Choosing the Right Token TTL for Your AI Agents

15 minutes vs. 4 hours vs. 24 hours. The right TTL depends on your agent's task duration, failure recovery model, and tolerance for extra latency on token refresh. There is no universal answer — but there is a framework for arriving at the right answer for your workload.

Why TTL matters more for agents than for humans

For human users, OAuth access tokens typically have a short TTL (15-60 minutes) backed by a long-lived refresh token that re-mints the access token transparently. The user never experiences token expiry as a disruption because the refresh happens in the background.

AI agents cannot use the same mechanism as gracefully. A mid-task token expiry means the agent gets a 401 from the API, which it must detect and recover from — either by refreshing the token and retrying, or by failing the task. The token refresh adds latency. If the agent is mid-way through a complex multi-step task, a 401 in the middle can cause partial execution with uncertain state, which is harder to recover from than a clean start-over.

This is why TTL selection for agents is a deliberate decision rather than an infrastructure default. The right TTL depends on the specific characteristics of the workload, not on general security guidelines.

The three variables that determine your TTL

Task duration. What is the typical duration of your agent's longest task? If your agent runs 5-minute PR reviews, a 15-minute TTL works — the token covers one task with comfortable headroom. If your agent runs 3-hour data processing jobs, a 15-minute TTL means 12 token refreshes per task, each adding latency and creating a potential failure point. For long-running tasks, the TTL should be longer than the task duration, not shorter.

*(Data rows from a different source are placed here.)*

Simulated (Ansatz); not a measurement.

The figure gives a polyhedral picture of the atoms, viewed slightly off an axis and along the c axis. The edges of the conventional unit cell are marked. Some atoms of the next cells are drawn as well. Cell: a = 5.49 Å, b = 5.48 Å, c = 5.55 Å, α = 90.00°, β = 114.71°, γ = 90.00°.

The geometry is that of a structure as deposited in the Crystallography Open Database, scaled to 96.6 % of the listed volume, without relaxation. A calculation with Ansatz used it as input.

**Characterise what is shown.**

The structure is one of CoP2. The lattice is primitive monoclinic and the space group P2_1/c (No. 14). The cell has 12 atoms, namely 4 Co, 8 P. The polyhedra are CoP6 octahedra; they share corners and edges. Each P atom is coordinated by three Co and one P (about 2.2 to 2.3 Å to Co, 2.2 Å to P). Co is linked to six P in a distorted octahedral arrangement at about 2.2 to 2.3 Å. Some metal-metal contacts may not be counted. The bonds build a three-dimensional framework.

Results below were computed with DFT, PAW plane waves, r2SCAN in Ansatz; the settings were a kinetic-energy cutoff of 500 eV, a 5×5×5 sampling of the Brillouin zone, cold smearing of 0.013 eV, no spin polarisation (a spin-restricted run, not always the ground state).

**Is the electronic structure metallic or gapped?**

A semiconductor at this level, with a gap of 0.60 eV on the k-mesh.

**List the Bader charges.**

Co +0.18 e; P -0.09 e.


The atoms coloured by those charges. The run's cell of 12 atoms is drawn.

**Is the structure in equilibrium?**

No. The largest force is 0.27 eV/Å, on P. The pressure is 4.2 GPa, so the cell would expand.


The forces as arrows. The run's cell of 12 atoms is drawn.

Failure recovery model. If a token expires and the agent gets a 401, what happens? If your agent framework handles 401s by refreshing the token and retrying the last API call transparently, short TTLs are workable. If your agent framework treats a 401 as a fatal error and aborts the task, short TTLs will cause frequent task failures for long-running agents. Check your framework's default 401 handling before setting a short TTL.

Blast radius tolerance. A longer TTL means a compromised token is valid for longer. If your agent handles sensitive data — financial records, personal information, production database access — the blast radius of a compromised token with a 24-hour TTL is much larger than one with a 15-minute TTL. For sensitive workloads, accept the operational complexity of shorter TTLs and better 401 handling in exchange for smaller exposure windows.

TTL recommendations by workload type

Short-lived discrete tasks (under 15 minutes). Recommended TTL: 900 seconds (15 minutes). Example: PR review agents, issue triage agents, Slack notification agents. These agents complete each task well within the TTL, so token expiry during a task is rare. The refresh overhead is low because tokens are re-minted once per task, not mid-task. The small blast radius is appropriate for low-sensitivity workloads.

Medium-duration tasks (15 minutes to 2 hours). Recommended TTL: 7200 seconds (2 hours). Example: code analysis agents, documentation generation agents, data transformation pipelines. The TTL covers the longest expected task duration. Build retry logic for 401s as a safety net, but design for it to rarely trigger. A 2-hour TTL is Alter's default because it covers most agent workloads without being unreasonably long.

Long-running autonomous agents (over 2 hours). Recommended TTL: 3600 seconds (1 hour) with explicit mid-task refresh logic. Do not use 8-hour or 24-hour TTLs for long-running agents as a shortcut for avoiding refresh logic. Instead, implement refresh proactively: check whether the token will expire within 10 minutes before each major operation, and re-mint if it will. This pattern gives you the security properties of short TTLs with the reliability of not getting surprised by mid-task expiry.

Batch processing agents with restart capability. Recommended TTL: 3600 seconds with checkpoint-based recovery. If your agent processes 10,000 records and can checkpoint progress, a token expiry should trigger a clean restart from the last checkpoint rather than failing mid-batch. Design the TTL to be longer than a single checkpoint cycle so expiry always happens between checkpoints, not within one.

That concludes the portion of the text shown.